Saturday, September 29, 2012

Exit a labyrinth

given a matrix of 0/1, where the 1s represent the walls of a labyrinth, find the exit

1. You can use a backtracking approach.
1) start moving around as a clock from X+1, Y+1 (X+1-Y+1, X+0-Y+1, X-1,Y+1, ...)
2) if you find 0 (free space) and it's not previous position then
2.1) save in a stack: current position, direction and previous position
2.2) change position and go to step 1)
3) if you find 1 (wall) to step 1)
4) if all possible position around are 1 or a previous position then
4.1) pop from the stack: current position, direction and previous position
4.2) go to step 1)

Fabio
fabioang@gmail.com

2. A kind of DFS:

Stack stack = new Stack(neigh(startPos));
visit(startPos);
while(!stack.isEmpty()) {
Position pos = stack.pop();
if (isExit(pos)) youFoundTheExit();
if (isWall(pos)) continue;
if(visited(pos) continue;
stack.pushAll(neigh(pos));
visit(pos);
}

The meaning of the helper functions should be clear enough. Neigh() returns the North,East,South,West positions respect the input one. If on the border, then only the positions falling into the matrix are returned.

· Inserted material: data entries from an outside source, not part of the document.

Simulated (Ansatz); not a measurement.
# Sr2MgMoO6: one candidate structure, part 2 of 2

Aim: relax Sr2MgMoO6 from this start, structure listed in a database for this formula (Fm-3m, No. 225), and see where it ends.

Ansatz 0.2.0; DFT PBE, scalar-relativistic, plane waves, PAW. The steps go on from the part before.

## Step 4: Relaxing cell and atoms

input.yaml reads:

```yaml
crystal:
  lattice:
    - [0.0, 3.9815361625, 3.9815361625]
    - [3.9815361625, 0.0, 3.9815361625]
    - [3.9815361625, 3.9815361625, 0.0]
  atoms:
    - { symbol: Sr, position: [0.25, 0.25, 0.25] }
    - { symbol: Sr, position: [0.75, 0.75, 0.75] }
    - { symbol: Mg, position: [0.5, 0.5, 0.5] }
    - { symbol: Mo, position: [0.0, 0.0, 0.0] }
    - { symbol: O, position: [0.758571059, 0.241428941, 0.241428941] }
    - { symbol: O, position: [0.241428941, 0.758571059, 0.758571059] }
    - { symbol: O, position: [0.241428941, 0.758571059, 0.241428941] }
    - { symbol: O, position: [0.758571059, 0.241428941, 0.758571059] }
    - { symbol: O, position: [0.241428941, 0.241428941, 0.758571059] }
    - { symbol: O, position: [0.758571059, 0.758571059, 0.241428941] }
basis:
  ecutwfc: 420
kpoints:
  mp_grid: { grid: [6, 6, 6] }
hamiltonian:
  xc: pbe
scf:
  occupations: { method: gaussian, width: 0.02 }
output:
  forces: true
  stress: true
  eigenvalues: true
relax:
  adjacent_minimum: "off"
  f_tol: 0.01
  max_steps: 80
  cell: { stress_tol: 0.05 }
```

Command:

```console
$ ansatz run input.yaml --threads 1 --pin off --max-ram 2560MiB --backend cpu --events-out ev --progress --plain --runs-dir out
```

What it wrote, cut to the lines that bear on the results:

A nice to have would be to the list of steps bringing to the exit from the start. That could be done by maintaining a separate list of positions. The challenge here is that during the backtracking steps we need to remove from this list all the positions that have been found in a deeper level of the BSF. This can achieved keeping track of the current BSF level and storing inside the Position object also the BSF level where that object has been generated. Using these two info the list update should be easy.